Yet Another Serious Bug That’s Been Around Forever

Filed under: Crypto,Open Source,Programming,Rants,Security — Ben @ 17:13

Late last year the Google Security Team found a bug in OpenSSL that’s been there, well, forever. That is, nearly 10 years in OpenSSL and, I should think, for as long as SSLeay existed, too. This bug means that anyone can trivially fake DSA and ECDSA signatures, which is pretty damn serious. What’s even worse, numerous other packages copied (or independently invented) the same bug.

I’m not sure what to say about this, except to reiterate that it seems people just aren’t very good at writing or reviewing security-sensitive code. It seems to me that we need better static analysis tools to catch this kind of obvious error – and so I should bemoan, once more, that there’s really no-one working seriously on static analysis in the open source world, which is a great shame. I’ve even offered to pay real money to anyone (credible) that wants to work in this area, and still, nothing. The closed source tools aren’t that great, either – OpenSSL is using Coverity’s free-for-open-source service, and it gets a lot of false positives. And didn’t find this rather obvious (and, obviously staticly analysable) bug.

Oh, I should also say that we (that is, the OpenSSL Team) worked with oCERT for the first time on coordinating a response with other affected packages. It was a very easy and pleasant experience, I recommend them highly.

30 Dec 2008

Morons Release Beautiful Attack

Filed under: Rants,Security — Ben @ 16:18

I’m in two minds whether to even talk about this, but I guess it’ll be all over the ‘net soon.

A rather lovely attack on X.509 certificates exploiting the weakness of MD5 was released today. Read the (very well written) paper for all the gory details, but the short version is you construct a pair of certificates with colliding MD5 hashes. One of these you send off to get signed, and the other you carefully arrange to have the “CA” bit set. This means the second certificate can now be used to sign any other certificate: in effect you have become a CA, using what is known as a chained CA certificate.

So why are they morons? Because they chose to 0day this attack. Why? Users could have been protected from this exploit quite easily – only browsers and CAs had to be notified, which is easily achievable without premature public disclosure. I have no idea why they chose not to do this, but they’ve certainly destroyed any trust I had in them – which is a shame, at least some of them were people I respected.

Ironically, their attack is rendered somewhat pointless right now, as it has been recently shown that Comodo will issue a certificate for any website to anyone at all, without verification.

4 Dec 2008

Making No Sense

Filed under: Rants,Security — Ben @ 20:27

Paul Madsen wants to continue to beat this dead horse. OK.

unphishable : impossible to phish, see phish.
phish: a fraudulent attempt to acquire sensitive information such as usernames, passwords, and credit card details by masquerading as a trustworthy entity in an electronic communication

This more inclusive definition does not guarantee (for some mechanisms, this would be the case) that there will be nothing on the authentication server that could be used by a insider to impersonate the user elsewhere. And so, this type of unphishable does not inevitably mean that it is appropriate to use the same credential everywhere.
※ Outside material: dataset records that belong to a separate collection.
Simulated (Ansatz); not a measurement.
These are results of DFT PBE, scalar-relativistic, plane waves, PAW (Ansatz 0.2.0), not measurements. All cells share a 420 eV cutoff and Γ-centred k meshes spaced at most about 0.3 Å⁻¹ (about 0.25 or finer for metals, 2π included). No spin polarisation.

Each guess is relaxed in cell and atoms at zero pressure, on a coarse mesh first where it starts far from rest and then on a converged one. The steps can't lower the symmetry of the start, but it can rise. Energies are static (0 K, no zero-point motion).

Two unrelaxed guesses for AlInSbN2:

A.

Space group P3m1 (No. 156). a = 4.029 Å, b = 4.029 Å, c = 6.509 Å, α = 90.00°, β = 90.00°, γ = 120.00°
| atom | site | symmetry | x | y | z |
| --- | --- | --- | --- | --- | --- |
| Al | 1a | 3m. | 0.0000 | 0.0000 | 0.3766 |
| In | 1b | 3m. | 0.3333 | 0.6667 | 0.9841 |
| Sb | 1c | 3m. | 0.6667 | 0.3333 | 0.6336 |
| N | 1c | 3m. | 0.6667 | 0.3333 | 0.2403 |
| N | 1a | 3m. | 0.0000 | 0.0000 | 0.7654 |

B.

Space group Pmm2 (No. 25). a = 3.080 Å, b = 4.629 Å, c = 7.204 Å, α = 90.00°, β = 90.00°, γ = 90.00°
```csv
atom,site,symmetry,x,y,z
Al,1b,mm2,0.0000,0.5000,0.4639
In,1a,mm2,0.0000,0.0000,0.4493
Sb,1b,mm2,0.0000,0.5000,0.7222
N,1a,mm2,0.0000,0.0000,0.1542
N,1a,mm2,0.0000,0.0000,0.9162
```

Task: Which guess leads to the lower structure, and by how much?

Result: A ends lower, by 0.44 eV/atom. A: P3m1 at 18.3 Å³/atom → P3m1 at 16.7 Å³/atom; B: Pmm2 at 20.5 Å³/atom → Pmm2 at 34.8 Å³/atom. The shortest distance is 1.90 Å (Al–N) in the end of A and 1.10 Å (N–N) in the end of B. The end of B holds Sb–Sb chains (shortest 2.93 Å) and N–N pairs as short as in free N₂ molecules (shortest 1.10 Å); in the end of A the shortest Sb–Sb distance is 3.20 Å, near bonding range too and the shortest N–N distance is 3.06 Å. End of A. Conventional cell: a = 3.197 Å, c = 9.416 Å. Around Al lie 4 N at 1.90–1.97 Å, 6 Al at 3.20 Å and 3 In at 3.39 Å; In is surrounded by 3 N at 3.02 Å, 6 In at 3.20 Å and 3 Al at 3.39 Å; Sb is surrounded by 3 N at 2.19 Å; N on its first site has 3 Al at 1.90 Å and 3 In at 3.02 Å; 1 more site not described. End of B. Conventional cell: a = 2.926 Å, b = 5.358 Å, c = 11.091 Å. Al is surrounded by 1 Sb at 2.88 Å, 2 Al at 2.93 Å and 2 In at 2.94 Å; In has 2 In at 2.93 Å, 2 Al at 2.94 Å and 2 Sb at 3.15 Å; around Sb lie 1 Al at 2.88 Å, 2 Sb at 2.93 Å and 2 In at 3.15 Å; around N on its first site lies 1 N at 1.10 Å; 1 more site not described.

It seems the plan here is to define certain ways of stealing your password as something other than phishing, and because I want to defend against them, I am therefore wrong. What a pointless argument!

OK, let’s call them unstealable instead of unphishable. Happy now?

2 Nov 2008

All Your Data Are Lost By Us

Filed under: Rants,Security — Ben @ 12:38

Don’t worry, if we put all our data into central government databases, it’ll all be fine. Except when it isn’t. Our esteemed Prime Minister says

“It is important to recognise we cannot promise that every single item of information will always be safe because mistakes are made by human beings. Mistakes are made in the transportation, if you like in the communication, of information.”

in the aftermath of yet another ridiculous data breach: this time, people’s passwords to the Government Gateway on a memory stick dropped in the road.

Perhaps it is uncouth to point this out, but … if the system had been designed by people with any security clue whatsoever there would have been no passwords to put on a memory stick in the first place.

I notice that Gordon thinks the contractors in this case (Atos Origin) are responsible and action should be taken against them (though how he squares this with his statement that such events are inevitable only a politician can tell you). Well, sure. But why is he not taking action against the morons that designed and approved a system that made it possible for Atos Origin to have the passwords in the first place?

My theory? Policy makers think that it is beneath them to actually understand the technologies they make policy about, or to consult anyone who does. So, it has not occurred to Brown or any of his advisers that this is actually an avoidable error.

24 Oct 2008

WTF Does Open Source Have To Do With Business Models?

Filed under: Open Source,Rants — Ben @ 14:52

Unless you are Red Hat, the answer is: about as much as eating lunch has to do with business models.

Whatever business you are in, you need your lunch, or you’re going to die. Likewise, but perhaps not quite so urgently, you need software. Open source is about getting the software you want for the minimum investment. It is cheaper and more efficient for those who need particular functionality to group together and provide it for themselves than it is to pay five different companies to not quite provide it in five different ways.

That’s all there is. End of.

So, when you read something like this: “Report: Pure Open Source No Longer a Viable Business Model”, what you are supposed to do is hit the keyboard violently and scream, “It never was, you morons! Get with the program!”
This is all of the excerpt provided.